Letter from Stephan Jones

Dear Mr. Haulman and Mr. Kamphausen,

I’m long overdue in thanking you for the compassion and courage you’ve shown from the start. Thank you for making a place where my loved ones could be laid to rest and their loved ones can come to pay their respects. It’s clear to me that you’ve extended yourselves and your resources purely from the goodness of your hearts, without concern for any praise or ridicule that might come your way.

You have my admiration and gratitude.

And now to finally see a memorial in place, a simple and lovely remembrance of each individual who died on November 18th, 1978…I don’t know how to say what I’m feeling right now. This means so much to so many. For people to see their names, their ages, their diversity…I am so happy.

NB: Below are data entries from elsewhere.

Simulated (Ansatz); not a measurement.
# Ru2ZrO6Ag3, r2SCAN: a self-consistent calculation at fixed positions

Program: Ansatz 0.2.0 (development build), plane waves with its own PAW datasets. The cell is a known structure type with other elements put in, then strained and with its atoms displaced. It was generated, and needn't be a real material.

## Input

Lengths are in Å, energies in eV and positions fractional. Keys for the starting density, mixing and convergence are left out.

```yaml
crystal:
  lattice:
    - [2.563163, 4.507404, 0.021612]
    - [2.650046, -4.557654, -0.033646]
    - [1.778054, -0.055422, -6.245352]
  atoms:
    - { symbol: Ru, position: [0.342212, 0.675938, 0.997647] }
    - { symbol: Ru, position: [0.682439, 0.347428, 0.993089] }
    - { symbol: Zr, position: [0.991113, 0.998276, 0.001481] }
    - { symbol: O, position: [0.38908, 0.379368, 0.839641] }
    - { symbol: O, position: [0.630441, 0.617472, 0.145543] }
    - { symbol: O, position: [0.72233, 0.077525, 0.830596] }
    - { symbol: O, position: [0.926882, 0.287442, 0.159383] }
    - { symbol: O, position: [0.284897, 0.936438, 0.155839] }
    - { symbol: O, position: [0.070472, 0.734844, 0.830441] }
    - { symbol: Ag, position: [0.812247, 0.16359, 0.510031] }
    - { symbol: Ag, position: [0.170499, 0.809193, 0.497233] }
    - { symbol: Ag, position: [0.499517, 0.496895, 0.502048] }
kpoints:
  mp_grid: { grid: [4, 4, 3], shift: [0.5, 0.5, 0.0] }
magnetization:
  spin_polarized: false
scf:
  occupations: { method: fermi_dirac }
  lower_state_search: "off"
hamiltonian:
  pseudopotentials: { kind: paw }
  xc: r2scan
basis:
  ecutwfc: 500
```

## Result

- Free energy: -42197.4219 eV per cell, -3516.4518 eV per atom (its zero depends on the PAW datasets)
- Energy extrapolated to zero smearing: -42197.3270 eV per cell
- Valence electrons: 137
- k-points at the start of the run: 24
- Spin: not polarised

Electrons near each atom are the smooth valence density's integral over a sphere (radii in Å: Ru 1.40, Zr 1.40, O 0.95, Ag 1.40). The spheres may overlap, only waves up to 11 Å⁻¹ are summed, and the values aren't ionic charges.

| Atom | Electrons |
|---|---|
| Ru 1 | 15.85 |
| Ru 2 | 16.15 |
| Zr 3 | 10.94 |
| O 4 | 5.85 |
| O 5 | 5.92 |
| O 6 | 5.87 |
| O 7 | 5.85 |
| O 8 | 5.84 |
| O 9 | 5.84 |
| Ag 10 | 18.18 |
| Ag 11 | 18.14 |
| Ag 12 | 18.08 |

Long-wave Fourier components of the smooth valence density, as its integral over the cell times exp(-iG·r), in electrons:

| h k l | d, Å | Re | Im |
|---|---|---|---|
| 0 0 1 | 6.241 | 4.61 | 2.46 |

I will be there on the 29th, for sure, to celebrate this with friends and family.

I can’t thank you enough. If there’s anything I can ever do to help you, please let me know.

To that end, despite a huge part of me that wants no part of it, I’m going to weigh in on the controversy that has been ignited about my father’s name being included on the memorial.

Honestly, if Jim Jones’s name had not been included, I would not have lifted a finger in protest – it’s not important enough to me to foster any ill will over it, but now that it has been included, I’m glad. From the first mention of a memorial wall some 30 years ago, back when I was still enraged at my father, I felt it was best to include his name on any memorial. I have a number of reasons for this that I’d like to offer here in support of your efforts.

Although it’s clear to me that the deaths in Jonestown would not have happened if Dad weren’t in the picture, everyone agrees that he didn’t get it done alone. Setting aside the many contributions of others to the climate of fear and despair that so pervaded Jonestown long before its final days and just focusing on that dreadful final night, we all know there were shooters at the airstrip, mixers and injectors of poison, armed guards, and other who facilitated the deaths, the killings, including those who physically restrained and forced…I think I’ve made my point. Who can judge who was a killer? Where do we draw the line? Who determines who deserves to be on a memorial and who doesn’t? God, there are people who hold the U.S. Government and the press and the Concerned Relatives responsible for what happened. Should Congressman Ryan, Patti Parks, and the members of the press who died be left off the memorial?

And why don’t we talk about those people in Jonestown who helped with the killings? Why don’t we rail against them? There is no one reason, of course, but I would argue that two main reasons are compassion – understanding that people lose their way, get swept up – and respect for their loved ones and family who have survived them. Well, like it or not, Jim Jones has surviving family. Forget me, forget my brothers…my sister. Jim Jones has grandbabies…and he will have great grandchildren and the burden of his legacy will likely not stop there.

Another reason to include Dad on the memorial, as I see it, is that if we continue to demonize my father, to speak of and show only his ugliness and his wrongs, most people will continue to ask, “How could anyone follow that guy? Why would they listen to him for a minute, let alone devote themselves to his movement?” And they will rest easy in their belief that it could never happen to them. How in the world is that of service to anyone, especially the people of Jonestown?

I once was gently asked, “How can you ever be proud of your father?” Right up to the moment that question was asked I thought I hated my father, but the words that came tumbling out my mouth in reply were “I don’t have to be proud of him, I just need to love and forgive him.” I knew those words were true the instant I heard them and I set about doing whatever was necessary to reach that ideal. I won’t bore you with what that was, but the most important thing I learned was the absolute power of love and understanding. And in close second was the realization that when I let go of being Dad’s victim – and of all the hatred and blame – and I really got him, really understood him, I was free of him and far more effective in standing up to people like him and to institutions and organizations like the one he started and destroyed. I was free to deal with me, to learn from ALL that has happened in my life, to be aware of and work to transform those frailties that make me vulnerable to men like my father and that might even lead to me becoming one, on some level.

And I was freed to truly honor and celebrate the loved ones I’d lost…to do what I could to make the very best of – to help us gain the most from – their sacrifice.

So, that’s what I’m trying to do here with too many words.

We have gone from being viewed as a bunch of crazies who dutifully lined up to “drink the Kool-Aid” to being hopeless victims who were tortured and murdered by one evil madman. When will they let us be human, landing somewhere around the messy middle, like the rest of our magnificent species?